Whether you are dealing with writing, or any other creative pursuits, athletic pursuits, academic or work pursuits, I think every person on earth is going to say at some point, “I could have done better," when looking at a piece of art or a book or performance.
Maybe.
Maybe you did already, maybe you could. Maybe you can’t. Maybe you won’t. That is briefly what I want to talk about today.
Someone writes a book, and they are reasonably praised, because writing a book is hard to do. They are published, you read it, and because you have been writing for a decade you can see the forest through the trees and the details on every leaf and say to yourself… “I can and have written better. Why am I not published?”
That is one perspective.
“I can write better than this! That means I can be published too,” is another one.
“J.K. Rowling is only so so…”
That is one perspective. Another is “J.K. Rowling brought a land of fantasy to the foreground and ignited reading in hundreds of thousands of kids who may not have picked up the genre otherwise.” She boosted the validity of the genre I write in. She made more readers for my future material.
It is very easy to fall into a trap of saying, with a frustrated huff, why bother, if they are going to publish crap! Or think you will never make it because nobody wants to listen to you, and you are stuck in a corner. I hear those voices too. The reality is that publishing, and MANY other industries are brutal, and the bulk of the praise and money and fame ALWAYS goes to a minority of people. That is the science of the Pareto principle. This is present in every system no matter how it is designed. Even random distribution trades over time.

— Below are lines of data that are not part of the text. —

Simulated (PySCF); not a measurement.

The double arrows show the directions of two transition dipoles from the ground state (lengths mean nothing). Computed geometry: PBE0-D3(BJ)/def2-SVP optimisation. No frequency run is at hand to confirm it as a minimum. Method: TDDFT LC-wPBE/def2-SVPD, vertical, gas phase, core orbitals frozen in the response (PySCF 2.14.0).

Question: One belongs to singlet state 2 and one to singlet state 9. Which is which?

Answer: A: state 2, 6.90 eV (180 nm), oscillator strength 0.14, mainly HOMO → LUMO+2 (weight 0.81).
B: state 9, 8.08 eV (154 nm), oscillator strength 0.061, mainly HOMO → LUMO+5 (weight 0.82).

Nobody is out to get you, almost ever. When we address the success of others we have a choice. Their success can be a road paver for something you want to do too. It can be a trailblazer to make the world a better place for things you also want to do, or you can be angry and talk in twenty years about the book you could have written, the race you could have run, the job you could have tried for or the chance you could have taken.
Don’t let anger be the enemy of trying.